The World Bank, in its latest Pakistan Development Update: Reimagining a Digital Pakistan released on April 23, 2025, has highlighted the importance of structural reforms to convert Pakistan’s current phase of economic stabilization into long-term, inclusive, and sustainable growth. According to the report, Pakistan’s economy is expected to grow modestly by 2.7% in the fiscal year ending June 2025, a slight increase from 2.5% in the previous year, driven primarily by recovering private consumption and investment in response to subdued inflation, improving financial conditions, and recovering business confidence.
While Pakistan’s macroeconomic indicators show signs of stabilization—evidenced by easing inflation, a primary fiscal surplus, and improvements in the current account—the report cautions that economic growth remains fragile and uneven. The agriculture sector has struggled due to adverse weather conditions and pest outbreaks, while the industrial sector continues to face headwinds from high input costs, increased taxation, and reduced public spending. The services sector has also experienced muted growth due to spillovers from underperforming agriculture and industry.
Despite these constraints, the World Bank projects that if Pakistan sustains its current economic policies and commits to deeper structural reforms, GDP growth could gradually improve to 3.1% in FY26 and 3.4% in FY27. However, this optimistic outlook is contingent on Pakistan’s ability to avoid delays in reform implementation and to withstand persistent risks including high public debt, policy volatility, global trade uncertainties, and climate-related shocks.
Najy Benhassine, World Bank Country Director for Pakistan, emphasized the urgent need to transition from short-term stabilization to structural reforms that fuel long-term progress. “Pakistan’s key challenge is to transform recent gains from stabilization into economic growth that is sustainable and adequate for poverty reduction,” he stated. He called for reforms focused on creating an efficient and progressive tax system, supporting a market-driven exchange rate, reducing import tariffs to enhance export competitiveness, and improving the overall business environment.
The report also casts a spotlight on the vital role of digital transformation in Pakistan’s economic future. As part of its broader development agenda, the World Bank calls for the mobilization of private capital to strengthen the country’s digital infrastructure and enable a more inclusive digital economy. It highlights significant disparities in digital connectivity across provinces, high costs of broadband access, and the need for robust digital public infrastructure (DPI) to support service delivery to citizens and businesses alike.

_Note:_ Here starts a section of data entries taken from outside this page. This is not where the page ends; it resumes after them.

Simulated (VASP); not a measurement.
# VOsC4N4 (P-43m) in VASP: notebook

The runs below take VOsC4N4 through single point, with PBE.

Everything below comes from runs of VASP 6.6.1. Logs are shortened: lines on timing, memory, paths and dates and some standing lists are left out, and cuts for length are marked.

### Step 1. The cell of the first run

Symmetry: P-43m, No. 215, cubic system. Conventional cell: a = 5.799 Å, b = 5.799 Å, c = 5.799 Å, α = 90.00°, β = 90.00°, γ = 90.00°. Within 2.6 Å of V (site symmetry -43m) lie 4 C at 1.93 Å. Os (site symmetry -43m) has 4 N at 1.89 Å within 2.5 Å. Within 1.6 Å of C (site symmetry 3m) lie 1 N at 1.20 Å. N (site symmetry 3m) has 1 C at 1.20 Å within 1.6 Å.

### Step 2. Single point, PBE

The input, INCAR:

Co-author of the report, Mr. Shahbaz Khan, stressed that “Closing the digital divide and expanding access to digital services require targeted legal and regulatory reforms, increased private investment, and the development of key digital infrastructure.” He noted the importance of strengthening digital identification systems, improving digital payment platforms, and fostering coordination between federal and provincial governments to build an inclusive and efficient digital ecosystem.
Lead author Ms. Anna Twum added, “Pakistan’s economy has turned the corner and stabilized. Yet, the outlook remains fragile, and any setbacks in structural reform implementation could undermine recovery and worsen external vulnerabilities.”
The report is part of the biannual South Asia Development Update series, with the April 2025 edition titled Taxing Times. It projects South Asia’s regional growth to slow to 5.8% in 2025 before rising to 6.1% in 2026, amid global uncertainty and domestic fiscal constraints. It also addresses challenges in tax mobilization across the region, where despite high tax rates, revenue collection remains below the average for emerging and developing economies.
Pakistan’s pathway to sustained prosperity, the World Bank concludes, lies in embracing reform with urgency—both in traditional fiscal policy and in unlocking the digital economy’s potential.